Lending Club Loan Analysis: Making Money with Logistic Regression

The Lending Club is an online marketplace for loans. As a borrower, you can apply for a loan, and if accepted, your loan gets listed in the marketplace. As an investor, you can browse loans in the marketplace, and invest in individual loans at your discretion. This peer to peer model has many advantages over traditional banking counterparts, for example, lower overhead costs, lower cost of capital, etc.

But what excites me the most about peer to peer lending is the democratization of data. As an investor, you can see each and every rejected, completed, ongoing, and available loan. While loan data excludes personally identifiable information, it does include attributes like credit rating, location, college education level, lines of credit, and descriptions of why the applicant needs the loan.

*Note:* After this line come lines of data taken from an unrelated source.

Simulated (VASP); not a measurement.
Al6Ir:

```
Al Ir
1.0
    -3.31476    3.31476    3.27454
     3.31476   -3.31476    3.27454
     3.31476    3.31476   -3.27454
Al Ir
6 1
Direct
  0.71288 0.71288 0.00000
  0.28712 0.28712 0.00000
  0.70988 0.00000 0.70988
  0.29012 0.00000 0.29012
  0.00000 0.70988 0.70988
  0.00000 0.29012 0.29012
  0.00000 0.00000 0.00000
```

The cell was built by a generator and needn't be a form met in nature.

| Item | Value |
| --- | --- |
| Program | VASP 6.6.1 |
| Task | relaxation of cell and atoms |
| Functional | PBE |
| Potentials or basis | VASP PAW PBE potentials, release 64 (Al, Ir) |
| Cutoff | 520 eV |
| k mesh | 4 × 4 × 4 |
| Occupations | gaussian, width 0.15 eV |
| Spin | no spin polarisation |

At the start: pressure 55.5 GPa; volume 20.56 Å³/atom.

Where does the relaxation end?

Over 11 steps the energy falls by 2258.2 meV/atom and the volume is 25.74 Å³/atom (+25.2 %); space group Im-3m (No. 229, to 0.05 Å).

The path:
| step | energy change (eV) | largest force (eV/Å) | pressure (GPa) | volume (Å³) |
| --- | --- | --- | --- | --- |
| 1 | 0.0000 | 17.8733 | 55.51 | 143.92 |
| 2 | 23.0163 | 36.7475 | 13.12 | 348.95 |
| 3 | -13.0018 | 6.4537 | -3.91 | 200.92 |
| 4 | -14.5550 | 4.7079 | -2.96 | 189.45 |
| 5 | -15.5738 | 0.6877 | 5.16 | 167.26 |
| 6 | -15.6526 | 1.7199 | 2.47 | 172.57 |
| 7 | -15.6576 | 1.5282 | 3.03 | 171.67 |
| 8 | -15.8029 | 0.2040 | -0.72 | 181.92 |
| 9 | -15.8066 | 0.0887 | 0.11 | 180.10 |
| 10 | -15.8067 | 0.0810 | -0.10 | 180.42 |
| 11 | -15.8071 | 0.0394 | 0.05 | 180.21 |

For your average investor who doesn’t have the sophistication (or time) to sift through tens of thousands of reviews, the Lending Club provides tools to find loans based on one’s risk and diversification goals. Being a data geek, I of course immediately downloaded the full dataset.

One of the first things I noticed was that many loans have fairly long descriptions:

"Dear Lenders, I was involved in a sports injury approximately 18 months ago…..Thank you for taking time to read this letter. Thank you"

While this borrower is clearly in an unfortunate situation (the full text was over 1500 characters in length), it appears as if borrowers who write longer descriptions actually have much higher default rates:

So, is it possible to aggregate across several attributes with the goal of improving upon Lending Club's basic investment strategies?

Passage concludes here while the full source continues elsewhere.